Some vehicles have one or two axles at the rear which steer passively, i.e. they are not turned by the steering wheel. For example, when a trailer is pulled to the right, the rear-steer axle pivots the wheels to the left to help the trailer turn, and to reduce sideways scrubbing on the tyres. This means reduced tyre wear (estimated at 4 tyres per 100,000km) and lower fuel consumption (estimated at up to 1000 litres per 100,000km, or 1%). It also provides for a tighter turning radius, assisting with manoeuvring.
The maximum steering angle is usually set between 8 and 27 degrees, depending on the type of vehicle. Modern systems have a steering lock which activates when driving in reverse.
The axle itself functions like a regular axle in terms of its specification – it will have its own brakes and be capable of supporting a standard axle loading. It can have single tyres or duals.
The axle may be able to be locked using a switch on the side of the vehicle.
The types of vehicles that tend to have rear steering axles are:
- Quad trailers (i.e. a trailer with four axles) – the rear one or two axles
- Tri-axle trailers (i.e. a trailer with three axles)
- 3-axle buses and coaches
- 8×4 and 6×2 rigids (uncommon)
- 5-axle prime movers (uncommon)
The rear-steer axle might also be a lift axle which can be lifted up when not required.

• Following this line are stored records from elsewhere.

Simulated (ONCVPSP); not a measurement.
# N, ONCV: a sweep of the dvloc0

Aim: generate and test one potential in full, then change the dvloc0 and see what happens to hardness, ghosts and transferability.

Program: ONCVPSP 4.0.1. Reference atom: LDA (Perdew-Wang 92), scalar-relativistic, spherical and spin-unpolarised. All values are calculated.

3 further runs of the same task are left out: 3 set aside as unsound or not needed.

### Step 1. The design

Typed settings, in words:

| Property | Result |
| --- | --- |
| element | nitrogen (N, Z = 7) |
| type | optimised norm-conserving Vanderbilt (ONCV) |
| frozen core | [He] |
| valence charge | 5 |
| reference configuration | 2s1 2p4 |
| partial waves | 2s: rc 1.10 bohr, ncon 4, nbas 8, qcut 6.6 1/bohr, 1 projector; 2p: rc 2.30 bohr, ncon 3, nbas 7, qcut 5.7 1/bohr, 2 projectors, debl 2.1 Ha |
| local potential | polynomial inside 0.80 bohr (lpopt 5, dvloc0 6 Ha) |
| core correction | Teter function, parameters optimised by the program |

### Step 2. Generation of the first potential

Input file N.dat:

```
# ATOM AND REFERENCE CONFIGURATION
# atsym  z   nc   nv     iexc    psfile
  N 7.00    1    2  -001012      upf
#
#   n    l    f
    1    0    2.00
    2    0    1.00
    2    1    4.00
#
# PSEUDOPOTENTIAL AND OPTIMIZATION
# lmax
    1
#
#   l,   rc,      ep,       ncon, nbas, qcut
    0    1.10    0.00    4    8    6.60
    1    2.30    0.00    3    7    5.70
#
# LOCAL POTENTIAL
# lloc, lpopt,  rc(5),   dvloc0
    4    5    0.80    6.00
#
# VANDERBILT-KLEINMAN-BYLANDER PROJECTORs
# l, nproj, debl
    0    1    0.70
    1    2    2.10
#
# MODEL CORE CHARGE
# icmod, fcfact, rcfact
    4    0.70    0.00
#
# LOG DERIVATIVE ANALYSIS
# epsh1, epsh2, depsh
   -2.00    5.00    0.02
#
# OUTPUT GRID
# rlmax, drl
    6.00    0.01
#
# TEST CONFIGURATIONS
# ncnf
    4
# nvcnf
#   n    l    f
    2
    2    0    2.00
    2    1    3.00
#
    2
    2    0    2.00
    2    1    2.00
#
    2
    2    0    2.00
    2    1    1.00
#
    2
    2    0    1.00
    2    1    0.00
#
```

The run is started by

Rear-steer axles might be actively steered on some vehicles such as mobile cranes where a 9 axle crane could have up to 5 front-steer and 2 rear-steer axles.
Hydraulic modular trailers have every axle able to steer, but these are not passive.
In the late ’80s several cars, including the Honda Prelude, featured four-wheel steer which steered the rear axle. This was abandoned by car manufacturers fairly quickly because of its unnecessary cost and complexity.